The powers that be have asked me, as is their custom, to write a “year in review” column. Now you might think this is a relatively easy task, but for me who cannot begin to remember what I had for dinner last night, this is a monumental challenge. I think the best way for me to prepare for this undertaking is to look at the 52 columns I wrote this year and see if any of them shake my memory.

I seem to recall visiting my doctor on several occasions and in each instance, he called me “Paul.” I wonder whether he calls Paul by my name and whether he treats me for Paul’s ailments.

I remember being overwhelmed by shopping for my fire rebuild. I sat on so many toilets I felt I might be suffering from a stomach disorder. When I finally chose a toilet I liked, I was informed that I was sitting on a bidet.

I travelled to Sequoia National Park to see the giant trees. As they grow older, the trees cease to get taller but expand in girth, just like me. I was so sore from all that walking that upon my return to Malibu, I sought a massage lady who tore me limb from limb. I felt like Mike Tyson had given me the massage.

A couple of months ago a fire in Eastern Malibu almost burnt the house down where I am staying until my home which burnt a year ago is rebuilt. I got out a garden hose and was prepared to save this house, but ended up giving myself a shower instead.  I don’t think I will ever be a fireman.

I saw an ad for brain enhancement—something I can use. The main ingredient comes from a jellyfish. I now need help from a jellyfish in order to think. It has come to that.

In the past, I always had plenty of material goods, but after the fire, I celebrated getting just about anything. It is amazing how a cheese board can generate immeasurable pleasure. There was almost nothing that people offered me I wouldn’t gladly take. That’s still true. I do understand the concept that it is better to give than to receive, but I must confess receiving is mighty fine.
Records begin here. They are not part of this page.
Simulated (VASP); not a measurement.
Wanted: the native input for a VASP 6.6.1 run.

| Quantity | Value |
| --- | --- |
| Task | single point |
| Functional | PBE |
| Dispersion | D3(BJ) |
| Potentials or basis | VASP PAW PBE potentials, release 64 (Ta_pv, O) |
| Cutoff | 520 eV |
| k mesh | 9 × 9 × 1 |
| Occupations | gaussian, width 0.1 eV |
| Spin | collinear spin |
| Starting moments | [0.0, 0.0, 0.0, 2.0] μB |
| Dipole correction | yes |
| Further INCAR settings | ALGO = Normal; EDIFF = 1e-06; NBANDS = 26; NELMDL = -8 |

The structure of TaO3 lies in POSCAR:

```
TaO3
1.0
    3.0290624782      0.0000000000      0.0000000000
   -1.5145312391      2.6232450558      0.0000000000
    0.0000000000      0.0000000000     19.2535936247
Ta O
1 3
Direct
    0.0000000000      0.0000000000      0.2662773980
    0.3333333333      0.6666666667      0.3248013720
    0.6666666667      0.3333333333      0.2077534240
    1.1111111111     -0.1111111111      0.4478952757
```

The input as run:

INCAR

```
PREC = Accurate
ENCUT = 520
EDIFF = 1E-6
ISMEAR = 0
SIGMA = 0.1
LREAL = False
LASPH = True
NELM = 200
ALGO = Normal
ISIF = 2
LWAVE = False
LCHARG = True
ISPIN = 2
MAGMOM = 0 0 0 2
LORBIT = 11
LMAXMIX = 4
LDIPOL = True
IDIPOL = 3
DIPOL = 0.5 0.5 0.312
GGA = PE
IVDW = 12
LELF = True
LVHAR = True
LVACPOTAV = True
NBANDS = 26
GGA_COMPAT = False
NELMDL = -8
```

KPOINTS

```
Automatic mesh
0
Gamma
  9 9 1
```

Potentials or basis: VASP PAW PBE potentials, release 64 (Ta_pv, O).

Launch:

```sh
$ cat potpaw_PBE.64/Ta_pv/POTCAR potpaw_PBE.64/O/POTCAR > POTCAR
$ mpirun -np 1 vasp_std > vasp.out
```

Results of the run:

I have spent considerably more time than I could ever have wanted in the belly of the Blue Whale, a gigantic building in the Design Center. I have looked at door knobs and faucets and toilet paper holders and everything else imaginable. There is far too much choice available, and if I were president, I would mandate a maximum of two choices per object. But I am not president, so I guess I will continue to browse and suffer.

Oh, I forgot to mention I am going bald, my new iPhone is pulling my pants down, and I am paying for the same dirt to be brought to and then removed from my building site.

Looking back over 2019, I can say It has been a so so year. On a scale of 1 to 10, this year has earned a solid 5. Things could have been much better, but then again, they could have been a lot worse. At least nothing I owned burned.